Specialist Decoration - Gilding

A number of gilding elements have been featured in our designs and commissions. Our highly trained gilders have completed many projects from historic, traditional and contemporary interiors, bespoke items of furniture and fibrous plaster treatments.

Specialist Decoration - GildingGilding encompasses an array of specialist decorative techniques including fine brush skills and sign writing. The term Gilding defines the application of gold and metal leaf as a final ornamentation or embellishment for interior and exterior surfaces such as wood, stone, metal, plaster and furniture.

Gold Leaf is really spectacular; it is an effect which cannot be created with any form of paint. Instead, thin leaves of real gold are applied giving the effect of a solid gold surface. Gold leaf can be used internally or externally as it is pure and can be left in its natural state as does not oxidise.
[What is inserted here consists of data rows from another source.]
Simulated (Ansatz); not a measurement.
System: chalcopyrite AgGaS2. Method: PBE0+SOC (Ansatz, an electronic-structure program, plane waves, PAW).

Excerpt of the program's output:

Metal or Gold leaves can be mixed between different metals or alloys. This can create the different colours for use in various finishes such as moon gold (which is a pinkish gold), Palladium (a silvery gold). Different karats or weights too will also offer numerous tonalities. There are metal finishes like Dutch metal (a mix of copper and zinc) that have the effect of gold but as it is not pure it needs sealing to prevent oxidising. Silver leaf has a slightly warmer tone than aluminium but again this needs to be sealed as it will rapidly oxidise.

We also create metal patina finishes for our paint and plaster designs. These encompass finishes like aged bronze, antique gold, contemporary champagne coloured silvers and verdigris copper.

A recent example of our gilding can be seen adorning the domed roof of the Wimbledon theatre where a gold leaf finish was applied to the statue replica of the Goddess of Gaiety (or Laetitia, as the angel is affectionately known). This gilding was part of a commemorative restoration marking the venue's 100th birthday. The Statue was removed in World War II as it was thought to be a direction finding device for German bomber aircrafts and replaced in 1991.